“Never Give Up on Anyone”: Educating about Homelessness

Sponsor: Museum of Homelessness (MoH) MoH Sponsor Picture
Sponsor Liaison(s): Matt and Jess Turtle
Student Team: Geraldine Benn
Tess Hudak
Marissa Pereira
Yanxi Xie

The Museum of Homelessness (MoH) is driven by a core principle of giving a voice to the people who have been silenced throughout history, especially with regards to the homeless community. The goal of this project was to assist the museum in the creation of educational resources to help schools fulfill a part of the Citizenship Curriculum, primarily Key Stages 3 and 4. Through extensive research, interviews, workshops, and a review of curricular materials on homelessness, the team developed a set of deliverables that included new web pages, a school database, a good practice guide and a set of lesson plans. Educating students about homelessness is one way to increase awareness about homelessness and instill the ideas of acceptance and tolerance in generations to come.



MoH Final Report

MoH Final Presentation

MoH Database of Schools

Catalogue of MoH Collection

Good Practice Guide Framework

Lessons and Supplemental Materials

Executive Summary

Despite being a continual part of culture, homelessness is inherently problematized in mainstream discourse. There has been a dramatic increase in the number of recorded homeless people in the U.K. in the last decade. There is no one singular cause for the rise in the homeless population, but it can be particularly attributed to changing housing policies and a disparity between the percent increase in annual income and nearly double percent increase the cost of purchasing a house since 2007. The homeless population face daily challenges and are often misunderstood and marginalized by mainstream society. Increasing awareness through education is one way to address some of these misunderstandings.

Giving a voice to people who have been silenced throughout history, especially with regards to the homeless community, is a principle by which the Museum of Homelessness (MoH) was founded. Co-founders, Jess and Matt Turtle, run the museum, along with a core team of individuals who are greatly supported by dedicated volunteers. The goal of this particular project is to develop educational resources to help schools fulfill a part of their curriculums, primarily in Key Stages 3 and 4. This project is intended to increase awareness about homelessness and expand the MoH’s influence through the creation of educational materials. Educating students about homelessness is one way to enhance public empathy and help eliminate some of the stigmas associated with homelessness.

Teaching homelessness in schools will not only help fulfill a part of the Citizenship and Personal, Social, Health, and Economics (PSHE) Curricula, but spark an understanding of homelessness in the next generation. Through interviews and desk-based research, the team confirmed the necessity of this project, reaffirmed the merit to teaching beyond testing material, and validated the importance of teaching about homelessness. The interviews revealed there is a lack of general understanding and knowledge about the topic, but there is potential in the current curriculum for homelessness to be added. The team developed four deliverables that aim to increase awareness through varying means of outreach and education.

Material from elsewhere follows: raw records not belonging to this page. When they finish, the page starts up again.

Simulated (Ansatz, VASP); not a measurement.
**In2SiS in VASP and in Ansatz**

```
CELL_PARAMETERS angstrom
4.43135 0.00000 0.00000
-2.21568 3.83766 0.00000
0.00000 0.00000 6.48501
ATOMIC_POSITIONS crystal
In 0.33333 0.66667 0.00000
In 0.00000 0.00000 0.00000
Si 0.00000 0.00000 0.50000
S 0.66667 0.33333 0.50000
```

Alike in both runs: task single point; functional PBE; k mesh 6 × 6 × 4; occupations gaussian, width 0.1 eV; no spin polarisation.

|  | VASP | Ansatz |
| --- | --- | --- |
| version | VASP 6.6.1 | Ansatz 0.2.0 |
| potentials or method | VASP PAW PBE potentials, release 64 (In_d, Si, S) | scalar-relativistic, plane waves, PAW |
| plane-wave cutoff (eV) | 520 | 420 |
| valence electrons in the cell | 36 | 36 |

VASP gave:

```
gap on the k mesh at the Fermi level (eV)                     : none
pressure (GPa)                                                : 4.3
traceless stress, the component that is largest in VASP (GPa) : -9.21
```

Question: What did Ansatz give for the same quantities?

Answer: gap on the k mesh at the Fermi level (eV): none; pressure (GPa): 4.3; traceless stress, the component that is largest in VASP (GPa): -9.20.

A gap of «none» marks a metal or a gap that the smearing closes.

  • New web pages for the MoH that includes a new Learn More tab for anyone who is interested in learning more about homelessness in the United Kingdom.
  • A school database that provides a preliminary list of schools for the MoH to contact for future integration of the resources that were created as a result of the project.
  • A good practice guide that the MoH will promote to teachers. The guide outlines approaches on how teachers can effectively teach homelessness in the classroom, and explains the sensitivities that exist around homelessness and serves to answers anticipated questions.
  • A set of lesson plans that meet Key Stage 3 and 4 requirements and incorporate objects from the museum’s collection. Each lesson is accompanied by worksheets and corresponding activities.

Interviews with educators provided insight into the workings of a classroom, while the needs and perspectives of the homeless community and professionals in the homelessness sector provided insight into what topics they felt would be important to focus the materials on. Their perspectives helped both identify the information that should be integrated into our materials and complete our resource framework. After working with the Museum of Homelessness and researching homelessness and education, the team determined several conclusions and recommendations for the museum.

There is a serious need to ensure the information is correct. It will become crucial to continually update the website and materials to portray the most accurate and up to date data for those interacting with the resources. In the materials, it is important to attract students’ attention and create material that will be interesting and engaging. The museum should create lessons and resources that are interactive and let students think independently.

Teachers need to be educated on the presentation of sensitive subjects and social issues to combat the need for these discussions in the classroom. Teacher education can begin with a workshop to generate an understanding of the necessary precautions that should be addressed when discussing a sensitive subject with students. The school curriculum is ever changing. The need to grow with the changes is vital to the continuation of the MoH’s educational program, because if the program did not transform existing materials to satisfy new or edited curricula, it would become obsolete.

Overall, the museum has the potential and determination to become a source of accurate, comprehensive, and empathetic information regarding homelessness and its impact on every citizen in the U.K.